Reputation: 12341
I want to iterate over a dataframe's major axis date by date.
Example:
tdf = df.ix[date]
The issue I am having is that the type returned by df.ix
changes, leaving me with 3 possible situations
If the date does not exist in tdf
an error is thrown: KeyError: 1394755200000000000
If there is only one item in tdf
: print type(tdf)
returns
<class 'pandas.core.series.Series'>
If there is more than one item in tdf
: print type(tdf)
returns
<class 'pandas.core.frame.DataFrame'>
To avoid the first case I can simply wrap this in a try catch
block or thanks to jxstanford, I can avoid the try catch block by using if date in df.index:
I run into the issue afterwards with an inconsistent API with a pandas series and a pandas data frame. I could solve this by checking for types but it seems I shouldn't have to do that. I would ideally like to keep the types the same. Is there a better way of doing this?
I'm running pandas 0.13.1 and I am currently loading my data from a CSV using
Here's a full example demonstrating the problem.
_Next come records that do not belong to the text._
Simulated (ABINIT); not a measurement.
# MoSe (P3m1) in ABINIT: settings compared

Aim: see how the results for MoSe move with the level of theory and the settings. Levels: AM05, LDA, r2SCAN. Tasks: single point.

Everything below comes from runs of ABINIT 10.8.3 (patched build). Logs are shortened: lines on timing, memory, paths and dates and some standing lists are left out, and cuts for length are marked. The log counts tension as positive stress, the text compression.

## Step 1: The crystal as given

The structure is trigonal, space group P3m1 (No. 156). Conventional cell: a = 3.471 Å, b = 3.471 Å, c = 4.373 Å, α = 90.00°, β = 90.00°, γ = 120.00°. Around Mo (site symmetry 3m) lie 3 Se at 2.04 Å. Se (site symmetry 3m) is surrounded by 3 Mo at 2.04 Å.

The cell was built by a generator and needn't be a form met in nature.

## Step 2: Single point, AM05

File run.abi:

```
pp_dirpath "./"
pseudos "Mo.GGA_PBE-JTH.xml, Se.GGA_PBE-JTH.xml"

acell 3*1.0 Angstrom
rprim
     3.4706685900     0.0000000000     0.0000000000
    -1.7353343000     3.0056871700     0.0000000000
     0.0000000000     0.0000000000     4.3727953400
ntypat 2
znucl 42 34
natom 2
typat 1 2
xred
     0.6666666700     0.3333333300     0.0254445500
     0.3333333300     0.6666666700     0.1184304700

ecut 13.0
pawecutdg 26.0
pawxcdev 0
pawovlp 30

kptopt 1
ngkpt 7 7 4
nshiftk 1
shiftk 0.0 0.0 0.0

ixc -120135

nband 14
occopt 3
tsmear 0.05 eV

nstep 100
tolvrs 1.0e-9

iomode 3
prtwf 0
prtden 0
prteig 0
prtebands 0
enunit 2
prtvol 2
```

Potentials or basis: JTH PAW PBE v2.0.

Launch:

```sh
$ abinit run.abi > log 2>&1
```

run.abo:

from pandas import DataFrame
import datetime
path_to_csv = '/home/n/Documents/port/test.csv'
df = DataFrame.from_csv(path_to_csv, index_col=3, header=0, parse_dates=True, sep=',')
start_dt = df.index.min()
end_dt = df.index.max()
dt_step = datetime.timedelta(days=1)
df.sort_index(inplace=True)
cur_dt = start_dt
while cur_dt != end_dt:
if cur_dt in df.index:
print type(df.ix[cur_dt])
#run some other steps using cur_dt
cur_dt += dt_step
An example CSV that demonstrates the problem is as follows:
value1,value2,value3,Date,type
1,2,4,03/13/14,a
2,3,3,03/21/14,b
3,4,2,03/21/14,a
4,5,1,03/27/14,b
The above code prints out
<class 'pandas.core.series.Series'>
<class 'pandas.core.frame.DataFrame'>
Is it possible to get the value of value1
from tdf in a consistent manner? or am I stuck making an if statement for and separately handle each case?
if type(df.ix[cur_dt]) == DataFrame:
....
if type(df.ix[cur_dt]) == Series:
....
Upvotes: 3
Views: 5384
Reputation: 15718
This toy code will return DataFrames consistently.
def framer(rows):
if ndim(rows) == 1:
return rows.to_frame().T
else:
return rows
for cur_date in df.index:
print type(framer(df.ix[cur_date]))
And this will give you the missing days:
df.resample(rule='D')
Have a look at the resample method docstring. It has its own options to fill up the missing data. And if you decide to make your multiple dates into a single one, the method you're looking at is groupby (if you want to combine values across rows) and drop_duplicates (if you want to ignore them). There is no need to reinvent the wheel.
Upvotes: 1
Reputation: 2555
You can use the apply
method of the DataFrame, using axis = 1
to work on each row of the DataFrame to build a Series with the same Index.
e.g.
def calculate_value(row):
if row.date == pd.datetime(2014,3,21):
return 0
elif row.type == 'a':
return row.value1 + row.value2 + row.value3
else:
return row.value1 * row.value2 * row.value3
df['date'] = df.index
df['NewValue'] = df.apply(calculate_value, axis=1)
modifies your example input as follows
value1 value2 value3 type NewValue date
Date
2014-03-13 1 2 4 a 7 2014-03-13
2014-03-21 2 3 3 b 0 2014-03-21
2014-03-21 3 4 2 a 0 2014-03-21
2014-03-27 4 5 1 b 20 2014-03-27
[4 rows x 6 columns]
Upvotes: 1
Reputation: 3387
Not sure what your trying to do with the dataframe, but this might be better than a try/except:
tdf = DataFrame.from_csv(path_to_csv, index_col=3, header=0, parse_dates=True, sep=',')
while cur_dt != end_dt:
if cur_dt in df.index:
# do your thing
cur_dt += dt_step
Upvotes: 2